The basketball history is so rich at Minneapolis North that there are times before practice starts when coach Larry McKenzie calls his players over, has them sit on the court and just look at the championship banners hanging on the wall.

"We use that as motivation," senior guard Tyler Johnson said. "Do we want to make a name for ourselves? Can we be remembered as one of the great teams in North history?"

A tall order indeed. Mention the name Minneapolis North to even casual fans and they usually associate it with high school basketball greatness. Khalid El-Amin. Jabbar Washington. Brett McNeal. Redd Overton. Ben Coleman. Kammron Taylor. Names that carry weight on the court.

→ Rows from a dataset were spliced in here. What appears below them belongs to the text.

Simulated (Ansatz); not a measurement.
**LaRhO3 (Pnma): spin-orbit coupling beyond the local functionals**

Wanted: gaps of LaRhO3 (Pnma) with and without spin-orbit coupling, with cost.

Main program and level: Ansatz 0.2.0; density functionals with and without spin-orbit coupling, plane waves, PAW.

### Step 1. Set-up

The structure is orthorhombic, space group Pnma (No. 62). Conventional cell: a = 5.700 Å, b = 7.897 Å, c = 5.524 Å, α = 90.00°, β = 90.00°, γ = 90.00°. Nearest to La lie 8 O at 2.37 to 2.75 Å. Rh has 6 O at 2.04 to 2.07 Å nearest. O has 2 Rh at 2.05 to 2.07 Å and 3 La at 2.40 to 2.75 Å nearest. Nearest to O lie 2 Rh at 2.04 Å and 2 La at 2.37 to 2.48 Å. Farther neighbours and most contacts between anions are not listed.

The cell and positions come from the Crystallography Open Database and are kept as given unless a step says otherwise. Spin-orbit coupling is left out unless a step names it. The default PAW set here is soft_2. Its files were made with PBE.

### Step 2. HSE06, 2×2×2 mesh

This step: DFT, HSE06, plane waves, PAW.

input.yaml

The Polars, once considered a yearly state tournament shoo-in, have been conspicuously absent for more than a decade. The last time North — a program with five state titles, 19 state tournament appearances and its distinguished alumni — qualified for the state tournament was 2003.

"Who would have thought North would have a 13-year drought?" McKenzie asked.

That lengthy hiatus is over. Ranked No. 1 for most of the season, the Polars cruised through the Section 4 playoffs and earned the top seed in the Class 1A bracket. They play first-time entrant St. Clair in Thursday's quarterfinals at Williams Arena, their first step on a path the entire north side of Minneapolis hopes will lead to another state championship.

It wasn't that long ago that this seemed not only difficult but unlikely. Enrollment dropped below 100 students a half-dozen years ago amid calls by the Minneapolis School Board to close the school. Community leaders and North's large alumni base staved off closure, and the school has slowly rebounded. In early January the school's enrollment was 295 students.

A big part of the recent growth can be tied to the boys' basketball team, for decades a source of pride on Minneapolis' north side.

"I live in this community," said McKenzie, who coached Minneapolis Henry to four Class 3A state titles from 2000 through 2003. "[When] we go places, I've got first-graders, kids 5, 6 years old, saying, 'Coach, I want to play for North.' Everywhere you go, you've got people pulling for you."

Most of the Polars are too young to remember the last state championship team, which competed with the state's biggest schools in Class 4A and featured three Division I recruits in Taylor, James Davis and Kevin Henderson. They've all heard about El-Amin, however. And they know the importance of basketball to the school.

"When I came here as a freshman, I started looking into the history," junior guard Isaac Johnson said. "I knew about Khalid El-Amin because I'm friends with his son [Ismael, a guard for Hopkins], but I also knew they'd fallen off. I wanted to bring them back."

Expectations are high on the talented, ultra-athletic roster, with five players who average between 11.8 and 14.8 points per game. The Polars aren't worried about being overconfident, however. Last-second losses in the Section 4 championship games in each of the past two years have made them hungry. McKenzie seasoned them with a difficult nonconference schedule that included Hopkins, the No. 2 seed in the Class 4A tournament. The Polars lost 98-96.

"We're about winning championships," McKenzie said. "I'm not a moral victory guy, but that Hopkins game showed me we're ready."

The time for hype and history lessons are over. Players know it's time to prove they have what it takes to take their place among the past North greats.

"Every night, I picture what it would be like if we win," senior Jamil Jackson Jr. said. "That's all I think about."